Imagine an athlete in training to run a ten mile foot race. The race will be run in a very hot, tropical place, and it will be necessary for him to run up and down large mountains. But to prepare for this long race, the athlete is doing resistance training and sprints in the gym. His outdoor training consists of half-mile runs through snow drifts in a large flat paddock during the middle of winter.
This athlete is in strategic misalignment. He is training to develop resources and capabilities (a sprinter’s power and bulk) that do not match his strategy (to run a long race) or his environment (a race that will occur in a hot, humid mountainous place). This athlete may be fit – because he trains – but he is not “in fit.” His strategy, his internal resources and his environment are not aligned.
Organizations have to address this issue too. Their competitive strategy must fit their environment and it must be matched and supported by the internal attributes of the company.
This is not easy. AOL, once the company that defined the internet for millions of Americans, failed to alter its strategy when the market moved away from dial-up internet subscription in the early part of this century. They kept sending out the free connection diskettes, trying to charge for content within their “walled garden” while the big wide free internet and broadband internet access burgeoned. The misalignment was left unchecked until it was too late to rectify, and the company has been dealing with the consequences ever since.
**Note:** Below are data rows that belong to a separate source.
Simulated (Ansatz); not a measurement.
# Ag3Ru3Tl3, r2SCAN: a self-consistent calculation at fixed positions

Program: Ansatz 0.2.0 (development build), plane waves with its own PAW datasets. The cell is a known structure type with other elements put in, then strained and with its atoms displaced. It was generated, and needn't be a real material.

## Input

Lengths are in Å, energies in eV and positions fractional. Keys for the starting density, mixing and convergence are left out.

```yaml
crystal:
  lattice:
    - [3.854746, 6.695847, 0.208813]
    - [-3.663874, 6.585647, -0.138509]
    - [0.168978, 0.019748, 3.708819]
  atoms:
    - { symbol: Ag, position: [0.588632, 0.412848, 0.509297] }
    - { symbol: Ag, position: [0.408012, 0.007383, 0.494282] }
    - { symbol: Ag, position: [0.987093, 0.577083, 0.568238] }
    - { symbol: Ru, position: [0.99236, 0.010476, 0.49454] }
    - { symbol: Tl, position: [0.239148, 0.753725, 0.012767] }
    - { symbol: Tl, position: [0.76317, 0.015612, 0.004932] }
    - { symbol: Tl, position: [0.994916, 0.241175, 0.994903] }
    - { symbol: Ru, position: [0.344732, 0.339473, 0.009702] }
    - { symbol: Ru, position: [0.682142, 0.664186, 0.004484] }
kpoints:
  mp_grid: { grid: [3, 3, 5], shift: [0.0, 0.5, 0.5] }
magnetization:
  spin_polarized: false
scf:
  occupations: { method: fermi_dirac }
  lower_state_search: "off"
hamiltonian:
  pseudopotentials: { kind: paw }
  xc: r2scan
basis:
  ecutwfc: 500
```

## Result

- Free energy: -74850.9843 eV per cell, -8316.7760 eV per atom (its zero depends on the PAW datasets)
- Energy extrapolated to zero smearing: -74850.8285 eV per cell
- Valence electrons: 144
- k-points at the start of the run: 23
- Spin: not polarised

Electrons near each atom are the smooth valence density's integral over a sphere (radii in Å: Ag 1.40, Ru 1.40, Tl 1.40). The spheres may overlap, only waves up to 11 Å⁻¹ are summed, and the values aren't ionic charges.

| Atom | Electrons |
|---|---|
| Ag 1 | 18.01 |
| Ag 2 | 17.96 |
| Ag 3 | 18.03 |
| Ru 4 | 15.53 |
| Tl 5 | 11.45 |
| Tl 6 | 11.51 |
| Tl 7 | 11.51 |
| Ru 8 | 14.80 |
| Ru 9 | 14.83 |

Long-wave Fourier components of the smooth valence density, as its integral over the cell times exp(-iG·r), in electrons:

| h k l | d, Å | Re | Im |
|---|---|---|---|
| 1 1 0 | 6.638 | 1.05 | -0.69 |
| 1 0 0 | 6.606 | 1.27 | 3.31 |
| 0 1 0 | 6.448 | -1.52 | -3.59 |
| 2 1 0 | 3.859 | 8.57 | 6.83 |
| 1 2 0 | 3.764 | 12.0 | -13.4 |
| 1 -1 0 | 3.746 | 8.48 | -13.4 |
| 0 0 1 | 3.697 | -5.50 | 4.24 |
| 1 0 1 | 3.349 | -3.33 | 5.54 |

The music industry has been forced to make massive strategic changes in order just to survive. But a closer look at the internal workings of these companies reveals that, whilst they may have hired some more tech-savvy people than before and restructured a little, they are still hiring the same sort of people as before and maintaining the same sort of organizational culture as served them well in the 1980s and 1990s. The world has changed dramatically for them, but their new strategic imperative of competing in a digital world is not being matched by changes in how the company is run internally. This fundamental lack of fit continues to obstruct their efforts to turn around a stagnating business.
This problem is getting more difficult to manage because, in the digital world, the competitive environment changes quickly. Thus, everything around that environment needs to change quickly too. Strategies are reasonably easy to change. But it has never been easy to change an organization or its people quickly. The quest for strategic alignment is as important as ever for the modern organization, but is now even harder to develop and maintain.